Before finding fame as the 20th century's greatest compiler and theorist of weird news, not to mention one of its most audacious and influential autodidacts, Charles Fort (1849-1932) was a journalist and pulp-story writer who amassed inventive ways to describe one thing in terms of something else. Among the few to glimpse these scraps was no less a literary titan than Theodore Dreiser, who was Fort's early magazine editor and steadfast champion. Bowled over, Dreiser offered to buy the odd collection from Fort. "They are better than any thesaurus," he raved, "a new help to letters."
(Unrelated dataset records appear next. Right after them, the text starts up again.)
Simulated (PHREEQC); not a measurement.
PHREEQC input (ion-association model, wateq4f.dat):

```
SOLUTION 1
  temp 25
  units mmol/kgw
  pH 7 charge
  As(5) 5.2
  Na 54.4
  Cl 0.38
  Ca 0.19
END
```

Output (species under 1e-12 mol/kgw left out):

. . . [S]ome of the 25,000 metaphors found their way into [Fort's] tenement-based pulp fiction and "The Outcast Manufacturers" (1909), his only novel. A sailor's forehead has "[e]xactly five wrinkles in it, as if it had been pressing upon banjo strings." One woman possesses a "nose like a tiny model of a subway entrance; nostrils almost perpendicular and shaped like the soles of tiny feet." Steinmeyer writes that Fort would often tinker with the metaphor as it was unfolding, as if "continually whispering into the reader's ear": "[S]he flushed a little -- flushes like goldfish in an aquarium, fluttering in her globe-like, colorless face -- goldfish in a globe of milk, perhaps -- or goldfish struggling in a globe of whitewash, have it."
Saturday, June 14, 2008
"The child grew up and became a policeman"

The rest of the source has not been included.